There have been many, and there still are many, who cannot read. Consequently, the printed Word of God is of little benefit to these illiterate individuals.
There have been many, and there still are many, in political and ecclesiastical bodies who keep God’s Word from those under their governance. Prior to the Reformation, the older Roman Catholic Church insisted that the Bible be kept from the common tongue. Today, many communistic governments, Islamic societies, and atheistic parents continue to do the same.
There have been many people groups, and there are still many cultures, which do not have the Word of God translated in their language. According to Wycliffe Translators, the full Bible is now available in 636 different languages, the New Testament is available in another 1442 languages, and selections of God’s Word have been translated in another 1145 languages. Therefore, 6.1 billion people have access to the printed Word. Yet, it is estimated there remains 160 million people without access to any part of Scripture in their primary language, and 1.5 billion individuals do not have the privilege of having a full Bible in their primary tongue.

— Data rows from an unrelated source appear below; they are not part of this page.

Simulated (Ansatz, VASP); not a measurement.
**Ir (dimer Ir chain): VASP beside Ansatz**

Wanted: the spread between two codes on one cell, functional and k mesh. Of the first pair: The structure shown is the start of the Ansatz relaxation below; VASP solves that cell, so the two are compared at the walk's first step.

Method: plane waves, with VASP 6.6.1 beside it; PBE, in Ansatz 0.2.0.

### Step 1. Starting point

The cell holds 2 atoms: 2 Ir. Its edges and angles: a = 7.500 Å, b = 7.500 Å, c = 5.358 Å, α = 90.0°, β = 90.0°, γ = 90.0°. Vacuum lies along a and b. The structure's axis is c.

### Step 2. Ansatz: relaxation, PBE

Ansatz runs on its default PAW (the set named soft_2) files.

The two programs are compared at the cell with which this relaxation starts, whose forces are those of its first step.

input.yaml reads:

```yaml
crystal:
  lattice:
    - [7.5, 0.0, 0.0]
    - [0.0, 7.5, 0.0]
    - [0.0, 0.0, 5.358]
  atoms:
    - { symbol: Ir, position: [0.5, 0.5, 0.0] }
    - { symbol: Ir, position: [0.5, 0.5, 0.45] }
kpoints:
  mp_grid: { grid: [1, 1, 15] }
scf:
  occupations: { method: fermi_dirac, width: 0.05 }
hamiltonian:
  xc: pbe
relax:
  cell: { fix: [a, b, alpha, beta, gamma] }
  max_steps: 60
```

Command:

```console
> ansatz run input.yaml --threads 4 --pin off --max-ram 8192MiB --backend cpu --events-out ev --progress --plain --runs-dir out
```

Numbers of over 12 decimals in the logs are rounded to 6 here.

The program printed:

In addition, due to proximity, poverty, or apathy, there have been many, and there still are many, who do not have personal copies of the Bible in their possession. God’s Word is out and about; it is all around them; but they are not impacted by it.
However, this is not the case for most reading this blog. Most of us hear the Bible read to us from the pulpit each Lord’s Day. We can then get in our cars and hear God’s Word read to us on the radio as we drive home. Following our time of worship, at any time we can select one of our many translations and hear God speak to us at our leisure. Then we can go about our business, and through our applications on our smart phones we can hide God’s Word in our hearts and in our pockets.
What a privilege!
What a responsibility! To whom much has been given, much is expected. Yes, we who have God’s Word always around us ought to think and walk differently than those suffering from biblical scarcity.
Therefore friends, how should we take advantage of the undeserved privilege given to us by God? We should devour his Word properly. And how should this be done? Christian fathers, writing from the seventeenth century in the Westminster Larger Catechism, have given us some good biblical counsel:
Question 157: How is the Word of God to be read?
Answer: The Holy Scriptures are to be read with a high and reverent esteem of them; with a firm persuasion that they are the very Word of God, and that he only can enable us to understand them; with desire to know, believe, and obey the will of God revealed in them; with diligence, and attention to the matter and scope of them; with mediation, application, self-denial, and prayer.
We must see the Bible as having greater value than gold — even the finest of gold. (Psalm 19:10) Fellow believers, do we highly view and revere the Scripture as an incredible keepsake passed down from our fathers from one generation to another? In one biblical example, people gave the Scripture a standing ovation; they stood in honor as it was read. (Neh. 8:3-10) Do we treasure God’s Word?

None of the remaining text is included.